‘We can’t end insurgency this year’
Defense Secretary Delfin Lorenzana on Tuesday admitted that it was impossible to end the communist insurgency this year despite plans by the Armed Forces of the Philippines.
“We cannot do it (end insurgency) this year because that is a big problem,” Lorenzana said on the sidelines of Tuesday’s joint Department of National Defense-AFP new year’s call in Camp Aguinaldo, pointing out that the communist insurgency has been festering for the last 50 years.
“We cannot end it in one year. But if our target would be the remaining three years of President Duterte’s presidency, we can probably do it,” he added.
The AFP chief of staff, Lt. Gen. Benjamin Madrigal Jr., in his speech at the event, told defense and military officials: “Let me remind everyone that our [objective] for 2019 is to achieve the President’s desire to ultimately win the peace and finally put an end to local communist armed conflict.”
He said this could be attained by “unifying our efforts at various levels of government with the end view of developing conflict-resilient communities.”
Madrigal was apparently referring to the national task force to end the communist insurgency, which Mr. Duterte heads.
Even as Lorenzana disputed the feasibility of the AFP’s 2019 target, he assured the public that it was “attainable” in a few years, explaining that localized peace talks and the implementation of the Enhanced Comprehensive Local Integration Program, or E-CLIP, had been working to convince droves of New People’s Army (NPA) fighters to surrender.
The defense secretary placed the current NPA strength at approximately 4,000 regular members, while its militia and underground movement, at some 50,000 members.
Not yet attainable
“We have to move [the 2019 deadline] because it is not yet attainable. There are still too many things to handle,” Lorenzana said.

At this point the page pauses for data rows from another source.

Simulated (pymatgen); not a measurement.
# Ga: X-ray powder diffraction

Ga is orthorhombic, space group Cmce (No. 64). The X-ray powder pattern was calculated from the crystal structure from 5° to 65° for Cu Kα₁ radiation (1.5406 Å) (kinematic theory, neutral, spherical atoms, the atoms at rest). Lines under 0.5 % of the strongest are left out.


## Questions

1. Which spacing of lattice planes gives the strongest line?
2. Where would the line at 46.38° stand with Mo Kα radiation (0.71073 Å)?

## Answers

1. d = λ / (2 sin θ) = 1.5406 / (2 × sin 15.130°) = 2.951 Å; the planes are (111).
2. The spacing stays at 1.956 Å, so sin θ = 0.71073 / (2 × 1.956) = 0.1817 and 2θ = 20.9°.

As to the possible revival of peace talks with the Communist Party of the Philippines (CPP)-NPA, Lorenzana said he would support it as long as negotiations were held in the Philippines and there were localized peace talks that were already working.
He addressed CPP founding chair Jose Maria Sison in Filipino, saying, “Mr. Sison, if you want the peace process, as the President said, let’s talk here in the Philippines, not in Norway.”
Lorenzana also asked for sincerity from the communist rebels in seeking peace.